I've been running through the days lately—one blurs into the next and suddenly, it's almost August.
It's almost August and it's sort of amazing how much things can change within a year. I remember thinking this back in December — did a mental comparison of the way things had changed so much — not so much from the year before, but the year before that. But the difference then was mostly negative. Now, not so much.
When I take the time to think about it, I suppose things are basically all the same. I mean, most of the really bad things that were happening a year ago were permanent sorts of things and none of them went away (or came back, as the case might be). But I guess now, having had a year to sort through things, they don't seem so bad.
Last year, I was counting off the days until I returned to school, taking secret delight in having to return to campus extra early. I reason I was one of the first people to move into campus. I'd been there almost a week by the time the minivans and SUV's from Long Island and New Jersey flooded Spruce Street as parents moved their freshmen into the Quad. I watched them leave in May, waited over a week, then left myself, taking not-so-secret dread in having to return home for the summer.
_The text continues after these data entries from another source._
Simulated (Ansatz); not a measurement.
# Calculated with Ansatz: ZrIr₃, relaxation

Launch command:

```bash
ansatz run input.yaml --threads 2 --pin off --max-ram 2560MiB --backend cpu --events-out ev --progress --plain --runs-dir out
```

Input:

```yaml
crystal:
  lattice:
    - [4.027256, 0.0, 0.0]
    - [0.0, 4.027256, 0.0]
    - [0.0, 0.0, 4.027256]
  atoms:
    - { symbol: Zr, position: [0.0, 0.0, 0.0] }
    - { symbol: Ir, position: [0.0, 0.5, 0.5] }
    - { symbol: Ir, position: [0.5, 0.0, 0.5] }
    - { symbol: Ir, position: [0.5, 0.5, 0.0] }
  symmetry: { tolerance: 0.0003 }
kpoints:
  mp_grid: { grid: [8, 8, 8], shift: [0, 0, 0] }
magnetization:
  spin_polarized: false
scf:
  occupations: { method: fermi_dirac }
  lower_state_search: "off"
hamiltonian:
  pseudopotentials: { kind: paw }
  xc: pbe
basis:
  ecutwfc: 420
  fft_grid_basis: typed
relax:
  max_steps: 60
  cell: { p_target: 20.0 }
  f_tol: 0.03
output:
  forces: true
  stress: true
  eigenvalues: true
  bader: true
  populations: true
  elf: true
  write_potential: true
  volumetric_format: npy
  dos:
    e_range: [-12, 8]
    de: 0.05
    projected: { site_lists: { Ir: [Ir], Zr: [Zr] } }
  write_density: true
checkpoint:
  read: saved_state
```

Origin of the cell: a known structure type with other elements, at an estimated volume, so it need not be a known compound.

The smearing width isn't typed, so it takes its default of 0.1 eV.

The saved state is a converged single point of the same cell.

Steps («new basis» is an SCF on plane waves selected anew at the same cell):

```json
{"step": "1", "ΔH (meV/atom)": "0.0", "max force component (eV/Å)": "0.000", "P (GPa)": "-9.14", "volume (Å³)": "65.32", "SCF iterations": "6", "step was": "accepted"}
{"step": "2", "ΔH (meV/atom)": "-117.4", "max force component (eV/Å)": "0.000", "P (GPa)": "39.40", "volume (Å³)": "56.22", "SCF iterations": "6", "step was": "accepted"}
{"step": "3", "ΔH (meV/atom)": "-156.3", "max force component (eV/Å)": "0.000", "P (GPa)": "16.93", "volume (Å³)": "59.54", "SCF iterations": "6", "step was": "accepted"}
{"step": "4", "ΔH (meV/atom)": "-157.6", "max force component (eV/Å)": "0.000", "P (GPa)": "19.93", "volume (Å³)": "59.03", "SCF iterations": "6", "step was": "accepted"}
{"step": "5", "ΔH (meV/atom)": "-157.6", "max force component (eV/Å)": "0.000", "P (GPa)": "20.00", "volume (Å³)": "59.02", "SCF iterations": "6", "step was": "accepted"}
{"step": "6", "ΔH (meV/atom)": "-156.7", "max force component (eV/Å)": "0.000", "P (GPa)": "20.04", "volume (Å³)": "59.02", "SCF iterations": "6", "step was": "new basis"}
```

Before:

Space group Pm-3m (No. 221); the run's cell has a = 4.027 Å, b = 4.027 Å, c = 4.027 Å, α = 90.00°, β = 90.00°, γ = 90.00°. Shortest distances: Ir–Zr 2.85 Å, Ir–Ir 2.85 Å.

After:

I tried to explain to someone why I was so afraid of home and more intangibly, the summer as a time of year itself, but I couldn't really. I know not all of the major events I categorize in the "bad things" column happened in the summer, but all of them seemed to have major tie-ins there. Somehow. And I was somehow afraid of that again.
Except now it's almost August and nothing bad has happened. Yet. I am not going to knock on wood about that, even if I should.
Anyway, time has been going quickly. And I have a feeling I'm going to miss this summer when it's all over, but I also think that there's more good to come soon.